About the job
Join Our Team at ai&
ai& is a cutting-edge global AI technology firm committed to addressing the surging demand for artificial intelligence solutions. Our dual mission is to establish ourselves as a leading AI research lab focused on localization while also providing comprehensive global infrastructure and computing services. We are developing a cohesive, state-of-the-art platform that amalgamates next-gen data centers, diverse computing resources, and advanced model services. We believe that owning the entire technology stack is pivotal to effectively building and scaling AI solutions.

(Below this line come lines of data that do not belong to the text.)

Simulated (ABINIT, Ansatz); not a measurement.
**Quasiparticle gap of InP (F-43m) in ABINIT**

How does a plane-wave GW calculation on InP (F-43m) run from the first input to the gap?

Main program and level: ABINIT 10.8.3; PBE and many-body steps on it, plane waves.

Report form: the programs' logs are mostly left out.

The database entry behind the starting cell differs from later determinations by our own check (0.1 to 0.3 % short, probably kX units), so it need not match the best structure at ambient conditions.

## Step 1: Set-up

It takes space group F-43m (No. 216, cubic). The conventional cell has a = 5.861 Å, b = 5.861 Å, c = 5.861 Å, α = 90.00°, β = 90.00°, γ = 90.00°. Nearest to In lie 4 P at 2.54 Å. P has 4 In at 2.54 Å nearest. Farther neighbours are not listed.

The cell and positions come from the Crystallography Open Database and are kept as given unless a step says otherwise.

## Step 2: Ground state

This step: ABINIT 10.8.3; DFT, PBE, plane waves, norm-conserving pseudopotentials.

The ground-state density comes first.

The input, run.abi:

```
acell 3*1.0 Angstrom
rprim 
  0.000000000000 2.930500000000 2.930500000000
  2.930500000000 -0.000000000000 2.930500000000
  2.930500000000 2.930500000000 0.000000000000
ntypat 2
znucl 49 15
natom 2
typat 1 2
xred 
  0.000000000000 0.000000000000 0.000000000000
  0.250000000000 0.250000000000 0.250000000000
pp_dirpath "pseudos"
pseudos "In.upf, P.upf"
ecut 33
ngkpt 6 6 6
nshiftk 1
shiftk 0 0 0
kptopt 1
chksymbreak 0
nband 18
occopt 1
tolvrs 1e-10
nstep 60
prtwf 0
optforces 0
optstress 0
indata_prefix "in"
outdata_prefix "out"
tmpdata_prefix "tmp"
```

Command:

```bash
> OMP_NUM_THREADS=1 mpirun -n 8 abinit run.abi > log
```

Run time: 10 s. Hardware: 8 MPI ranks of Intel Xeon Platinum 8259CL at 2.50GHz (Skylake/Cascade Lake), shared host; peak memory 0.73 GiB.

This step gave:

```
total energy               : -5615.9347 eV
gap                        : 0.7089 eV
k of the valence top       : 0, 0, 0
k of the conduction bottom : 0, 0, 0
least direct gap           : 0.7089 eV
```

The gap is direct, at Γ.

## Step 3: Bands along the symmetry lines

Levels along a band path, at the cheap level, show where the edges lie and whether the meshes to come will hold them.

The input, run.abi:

At ai&, we empower small, agile teams with the autonomy to confront significant challenges. We prioritize breaking down complex problems into digestible components and collaboratively addressing intricate issues. We are in search of driven, mission-oriented individuals who exhibit substantial personal initiative. Curiosity is the cornerstone of our talent, and we desire team members who are excited to grow alongside our dynamic technology and expanding enterprise.
We are actively recruiting talented individuals globally, with offices in Tokyo, San Francisco, Austin, and Toronto. We are eager to connect with exceptional talent wherever they may be located.
As an Inference & Serving Engineer, your mission is to create a high-performance, multi-tenant serving architecture that maximizes the utilization of varied hardware resources. You will navigate the complexities of various state-of-the-art inference frameworks and engines, optimizing the runtime for specific workloads. Your responsibilities will encompass not just Large Language Models but also pioneering Generative AI applications, including high-throughput video generation and sophisticated multimodal systems with heightened memory and computational demands.
Your role extends beyond merely deploying models at scale; you will build a robust system that unites specialized, high-performance clusters with extensive, multi-node deployments as our company expands. A profound understanding of the 'Inference Triangle' is essential—continually fine-tuning the stack to achieve the ideal balance between low latency (TTFT/ITL), high throughput, and inference quality (Precision/Quantization). The ideal candidate should be a hands-on engineer who perceives the entire GPU fleet as a singular, programmable compute fabric and is enthusiastic about engaging at every level of the stack.